I’m guilty. There, I said it! I can’t blame anyone. I got myself here. The burnout I experienced last year that led to me resigning – I take full responsibility. Those ideas I thought should be implemented but never were – I take full responsibility. Those people who say and do things that upset me – I take full responsibility. And on and on…

You may wonder what the heck I’m going on about. If so, I’m talking about one of the Success Principles covered in Jack Canfield’s book of the same name. And here’s a brief side note: I’ll be creating easy-to-digest highlights of books that I have found to be helpful in promoting people to live what I call an “Ex-Ordinary Life”, and Success Principles is one of those books, so stay tuned or sign up to be notified whenever these start being released. You can also add a comment below, and I’ll add you to the waiting list (and while you do so, why not let me know of any non-fiction books you’d like to see highlighted?)

Now, where were we?…

Ah, yes… Principle no. 1: Take full responsibility for 100% of your life. Yikes! This one was a toughie to digest. I mean, why should someone’s absurd behaviour be my responsibility? And what if I’m mugged, or worse? Is that my fault? Well, that’s not what this means. What this means – at least as far as my interpretation is concerned, and how I choose to apply this principle to my life  – is that we all have a choice when it comes to how we act and react almost all of the time, thus shaping the current circumstances we find ourselves in. So, in the context of me burning out in a previous job role, I found myself blaming certain people, attitudes and policies for my burnout, when, in reality, I could’ve looked at things this way:

1. Accept the way things were, and get on with it

2. Try to introduce or campaign (more) for change

3. Accept that change would either not happen, or not happen on the timescale I needed, and move on

Instead, I wasn’t firm enough and kept accepting what I was told, hoping against hope that “this time” things would change. I remained in denial until it broke me, and I blamed “them”. Always them, and never me.

But was that fair? Months ago, I would’ve said yes. Now, though, I see that I should’ve taken full responsibility for how I felt; for my needs, desires and so on. I should’ve given myself an ultimatum and moved on sooner.

The funny thing is, I am now in a very exciting role that benefits from the past 7 years of experience, not to mention other life and work experience, and I wouldn’t change anything because I wouldn’t be here if it weren’t for the burnout I allowed myself to go through.

So, while I choose to take full responsibility for my actions and lack of action that brought about my burnout, I am equally grateful because those experiences shaped the path that led to where I am now.
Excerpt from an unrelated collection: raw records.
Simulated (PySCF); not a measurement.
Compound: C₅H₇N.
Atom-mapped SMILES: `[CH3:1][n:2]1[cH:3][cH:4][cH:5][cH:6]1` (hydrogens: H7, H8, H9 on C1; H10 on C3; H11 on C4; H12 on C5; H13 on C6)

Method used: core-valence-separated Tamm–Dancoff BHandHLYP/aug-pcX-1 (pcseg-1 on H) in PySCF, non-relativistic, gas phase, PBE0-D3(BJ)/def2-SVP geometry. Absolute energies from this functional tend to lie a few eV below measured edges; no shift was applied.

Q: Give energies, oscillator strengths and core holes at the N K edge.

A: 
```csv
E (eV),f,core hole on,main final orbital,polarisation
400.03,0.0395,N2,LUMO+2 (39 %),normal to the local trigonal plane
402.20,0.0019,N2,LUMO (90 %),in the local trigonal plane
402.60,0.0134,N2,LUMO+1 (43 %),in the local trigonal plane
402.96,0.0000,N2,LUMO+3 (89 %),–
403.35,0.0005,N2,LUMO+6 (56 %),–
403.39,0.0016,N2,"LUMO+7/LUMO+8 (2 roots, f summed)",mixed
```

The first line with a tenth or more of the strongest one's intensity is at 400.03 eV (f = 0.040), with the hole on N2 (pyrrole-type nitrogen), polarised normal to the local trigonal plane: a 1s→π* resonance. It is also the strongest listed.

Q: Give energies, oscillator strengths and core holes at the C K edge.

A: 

But still, that doesn’t change the fact that we all choose what we do or don’t do every day, and too often we (or at least I) blame others for our circumstances, when in fact, there were most likely things we could’ve done differently; things we could have said or not said; bought or not bought; relationships we could’ve ended or initiated. And on and on.

So, the question is: will you accept 100% responsibility for your life, and if not, why not?